The tariff on account of which this prosecution was based was as to rates to be used on fruit or vegetables loaded in refrigerator cars, and covers the charge for refrigerator service. A party in El Reno complaining to the Commission of the rate assessed by the appellant on a car of cabbage from Topeka, Kan., an examination was made by the Commission, and it was ascertained that the previous tariff, to wit, tariff C, had been filed, but that D had not, and that there was no way to ascertain the rate. The complaint was then filed. After the filing of the complaint the appellant filed the tariff with the Corporation Commission.

On the part of the appellant, the chief of the tariff bureau of the appellant testified that as to said tariff the railway company's records showed "that a copy of it was sent to the Oklahoma Commission on May 6, 1910, or a month before the tariff became effective." He further testified as follows:

"We have no intention whatever of not wanting to file the tariff, because we filed the previous tariff, or the tariff that it canceled; and the instructions are and have been in effect for quite a few years that tariff that in any way affects Oklahoma rates, whether intra or interstate, a copy should be immediately filed with the Commission; and I don't know of any instances where a copy has not been forwarded to the Commission within *Page 373 one or two days after its receipt from the printers. We have a record up there showing all the tariffs we forward to the Commission, and this tariff, before I made the affidavit I looked it up, and our records show that it was forwarded. By Mr. Henshaw: Q. Well, what has been the system of forwarding tariffs? A. We forward by United States mail, unless the quantity is so large that we have to forward by express."

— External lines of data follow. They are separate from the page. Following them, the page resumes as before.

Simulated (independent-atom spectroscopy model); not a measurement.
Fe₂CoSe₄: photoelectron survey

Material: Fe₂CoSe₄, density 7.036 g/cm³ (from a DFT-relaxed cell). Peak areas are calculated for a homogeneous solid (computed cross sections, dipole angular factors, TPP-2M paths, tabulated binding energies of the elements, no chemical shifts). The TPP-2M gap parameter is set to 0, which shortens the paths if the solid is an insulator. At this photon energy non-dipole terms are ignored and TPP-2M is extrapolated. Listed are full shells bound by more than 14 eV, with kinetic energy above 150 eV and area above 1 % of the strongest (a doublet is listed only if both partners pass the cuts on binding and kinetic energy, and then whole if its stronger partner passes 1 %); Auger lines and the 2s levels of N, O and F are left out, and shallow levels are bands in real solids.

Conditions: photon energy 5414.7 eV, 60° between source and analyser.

On this evidence the appellant was adjudged guilty of contempt and fined $25. The judgment of the Commission is as follows:

"The information alleges that the defendant violated order No. 198 by failing to file tariff 8123-D prior to the time the same became effective. The evidence shows this tariff, carrying rates to be applied on fruit or vegetables loaded in refrigerator cars, and covering the charges for refrigerator service, was not filed prior to the time the same became effective in the state of Oklahoma, and the Commission did not know of its existence until the shippers wrote to the Commission, complaining of the rate assessed thereunder. The rule covered by this tariff seems to be greatly out of line. All tariffs must be filed with the Interstate Commerce Commission thirty days prior to going into effect, unless special permission is given for them to go into effect upon a shorter notice. The defendant's evidence shows that their records show that a copy of this tariff was sent to the Oklahoma Commission on May 6, 1910, or a month before the same became effective. The defendant further denied any intention whatever of any desire on its part not to file these tariffs, whether the rates covered by such tariff are state or interstate. Tariffs are usually forwarded by United States mail. The Commission has had much trouble in having tariffs filed before they became effective. Railroad after railroad has been let off, without imposing any penalty, upon first one excuse and then another, the same as now offered. This can no longer be tolerated. These tariffs must be filed as provided in the order. The only evidence we have that the defendant made any effort to file the tariff was that their records show that the tariff was sent. Their records could show this and yet be in error. At any rate, the tariff was not filed with the Commission, and, inasmuch as the Commission acknowledges receipt of these tariffs, the defendant, not having any such receipt in its possession, should have seen that the tariff was on file. It is therefore ordered and adjudged that the defendant be fined the sum of $25 and costs for the violation of order No. 198, failing to file the tariff mentioned in the complaint prior to the time it *Page 374 went into effect. For all of which cost and fine let execution issue."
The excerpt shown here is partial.